Do you want people to use the rules to simulate characters abilities or not?? Or is the game ALWAYS a test of player skill, with no intent at simulating character abilities in a cohesive modelling way at all??

I'm thinking Jedipotter would be happier playing AD&D, where player knowledge was ALL the PCs had to use. But to depend on metagaming in a game with a built-in skill system for knowing things seems perverse.


It is not a crime against gamedom for players to know stuff in character. Characters invest in the knowledge skills. They've earned the information gained. Adventurers are not ignorant doofuses who know nothing of the world they live in. They are right there learning and experiencing.

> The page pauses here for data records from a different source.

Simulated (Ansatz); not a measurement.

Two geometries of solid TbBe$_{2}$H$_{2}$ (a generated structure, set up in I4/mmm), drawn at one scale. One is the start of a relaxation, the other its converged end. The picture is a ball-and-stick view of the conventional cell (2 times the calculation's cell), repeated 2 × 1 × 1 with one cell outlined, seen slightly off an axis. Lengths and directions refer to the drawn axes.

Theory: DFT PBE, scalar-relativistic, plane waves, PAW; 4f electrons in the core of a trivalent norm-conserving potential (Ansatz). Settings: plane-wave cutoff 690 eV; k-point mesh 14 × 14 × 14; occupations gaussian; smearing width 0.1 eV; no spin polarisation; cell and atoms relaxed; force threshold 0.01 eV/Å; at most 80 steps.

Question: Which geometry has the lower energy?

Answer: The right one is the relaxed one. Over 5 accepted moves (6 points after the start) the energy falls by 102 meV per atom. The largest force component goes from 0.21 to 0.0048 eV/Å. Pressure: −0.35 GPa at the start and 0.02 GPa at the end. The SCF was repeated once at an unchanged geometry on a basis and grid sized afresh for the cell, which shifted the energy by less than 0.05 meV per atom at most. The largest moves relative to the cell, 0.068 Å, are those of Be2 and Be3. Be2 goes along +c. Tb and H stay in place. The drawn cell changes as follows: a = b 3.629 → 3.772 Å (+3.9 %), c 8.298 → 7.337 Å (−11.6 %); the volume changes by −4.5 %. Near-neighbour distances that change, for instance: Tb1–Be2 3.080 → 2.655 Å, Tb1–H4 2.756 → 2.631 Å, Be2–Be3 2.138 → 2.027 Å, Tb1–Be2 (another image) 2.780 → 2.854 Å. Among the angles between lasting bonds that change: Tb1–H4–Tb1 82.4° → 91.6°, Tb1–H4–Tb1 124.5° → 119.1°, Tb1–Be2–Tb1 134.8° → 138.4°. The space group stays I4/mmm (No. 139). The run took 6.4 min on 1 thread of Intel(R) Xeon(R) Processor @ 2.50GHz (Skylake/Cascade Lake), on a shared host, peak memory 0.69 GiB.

Unless they have too few skill points per level to afford any knowledge skills, in which case they WILL be ignorant doofuses. Nothing like a level 10 Fighter who STILL has no idea who these angry green people who keep swinging battle-axes at him are.... :smalltongue:


It's not bad role playing to ask and expect the players to read, remember and use game information. I give out plenty of game handouts, and if a player is too busy or lazy to read them, then they don't get the ''free roll to know all'' during the game.


Memorizing D&D books isn't a 'game', it's a _career_ at this point. How many books in just the "Monster Manual" series are there now!? And that's not even counting all of these... (http://en.wikipedia.org/wiki/List_of_Dungeons_%26_Dragons_3.5_edition_monsters)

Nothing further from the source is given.